Herb Kelleher, the company's chief executive, sums up the airline's success formula like this: 'Better quality, plus lesser price, equals value - plus the spiritual attitude of our employees, equals unbeatable.'

Southwest Airlines is so far ahead of the competition it hardly seems fair. Its costs are much lower. So is airport turnaround time. Its youthful aircraft fleet logs many more flights than those of others carriers. Wages are high, but productivity is even higher.

That is why the airline, now serving 41 cities, is so consistently profitable in an industry stuck in intensive care. Southwest also tops customer service polls and was rated in one respected survey as the safest airline over the last 20 years.

What's the secret? The grand scheme is simple - even elegant. Short hauls only. No baggage transfer. No food. No seat assignments. One type of aircraft - and so on.
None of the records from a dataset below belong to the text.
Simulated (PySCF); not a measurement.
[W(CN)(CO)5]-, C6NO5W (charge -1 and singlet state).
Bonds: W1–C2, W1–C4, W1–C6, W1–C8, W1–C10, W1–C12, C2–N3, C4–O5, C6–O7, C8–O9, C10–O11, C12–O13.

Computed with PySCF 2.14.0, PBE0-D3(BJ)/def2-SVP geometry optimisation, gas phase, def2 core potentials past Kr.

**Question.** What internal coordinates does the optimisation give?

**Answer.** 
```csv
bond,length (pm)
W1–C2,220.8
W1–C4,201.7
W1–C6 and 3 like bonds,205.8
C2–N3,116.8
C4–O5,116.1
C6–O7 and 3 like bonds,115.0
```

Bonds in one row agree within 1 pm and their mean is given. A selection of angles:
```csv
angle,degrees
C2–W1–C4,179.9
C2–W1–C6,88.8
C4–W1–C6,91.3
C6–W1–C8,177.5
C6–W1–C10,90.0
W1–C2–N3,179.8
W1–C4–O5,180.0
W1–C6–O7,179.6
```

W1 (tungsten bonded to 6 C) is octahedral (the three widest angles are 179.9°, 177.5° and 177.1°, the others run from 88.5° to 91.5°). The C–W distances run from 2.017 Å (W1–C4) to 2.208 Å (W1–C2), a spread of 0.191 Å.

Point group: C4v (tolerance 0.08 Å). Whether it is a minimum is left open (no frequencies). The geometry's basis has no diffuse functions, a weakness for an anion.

But there's more: Southwest has soul. Or, as Kelleher, the airline's larger-than-life CEO, puts it: 'We defined a personality, as well as a market niche. (We seek to) amuse, surprise, entertain.'

Kelleher is as shrewd a businessman as I've met, but it is his human side that is so exceptional. He easily peppers his remarks with 'love' (the airline's stock symbol), 'fun' and 'spirituality'. He rips chief execs who sit on numerous outside boards and hang out mostly with one another. Kelleher insists he gets his kicks hanging around his people at Southwest.

'They are restorative and rejuvenating for me,' he said. 'Ponce de Leon was looking in the wrong place when he sought the fountain of youth in Florida. The people of Southwest are the fountain of youth.'

While Kelleher gives his customers a better deal and a good time, he is clear that the people of Southwest come first - even if it means 'firing' some customers.

Are customers always right? 'No, they are not,' Kelleher snaps back. 'And I think that's one of the biggest betrayals of your people that you can possibly commit. The customer is frequently wrong. We don't carry those sorts of customers. We write to them and say: 'Fly somebody else. Don't abuse our people.'

Such beliefs - and actions - have put Southwest in a unique Top Ten, according to the authors of The 100 Best Companies to Work for in America. To be allowed to join the Southwest game, you undergo an intense hiring process that includes at least a half-dozen interviews. But you won't be subjected to psychological tests.

'What we are looking for first and foremost is a sense of humour,' Kelleher told Fortune magazine. 'Then we are looking for people who have to excel to satisfy themselves - and who work well in a collegial environment. We don't care that much about education and experience, because we can train people to do whatever they have to do. We hire attitudes.'

Colleen Barrett, executive vice president for customers (she began as a secretary), told me the airline looks for 'listening, caring, smiling, saying thank you and being warm' - and that is in hiring accountants as much as reservations agents and flight attendants.

The spirited workforce is also flexible. Though unionised to the hilt, anyone will help anyone else in a pinch. 'Our people are results-oriented, not process- oriented,' Kelleher said. 'They are not form-oriented; they don't focus on the organisational hierarchy or position or title.'

So this, then, is a profitable no-frills airline? Whoops] Don't say 'no frills' anywhere near Ms Barrett. 'Oh, no, no. Not no frills. A frill is something extra special, and we offer something extra special every day.' For Southwest, cheap means 'more for less, not less for less,' said one executive.

Kelleher's magic - matchless business acumen and oversized heart - has led the way to 21 straight years of black ink in a vipers' pit of an industry. In the early days, Braniff (which, with the help of a few friends, had blocked Kelleher's efforts to take off for almost five years) undercut Southwest's bargain basement dollars 26 fare. Kelleher's response to Braniff's dollars 13 ticket price was to give his passengers an only-on-Southwest choice: dollars 13 to match Braniff, or pay the dollars 26 and get a bottle of premium liquor. (Southwest ended up distributing a lot of booze.)

Two decades later, Fortune wondered, on its cover, if Kelleher was the best chief executive officer in America. He may well be. He has arguably created air travel's Greatest Show on Earth - plus you get where you're going on time, with your bags and with your wallet intact, and without heartburn from typical airline food. Not bad.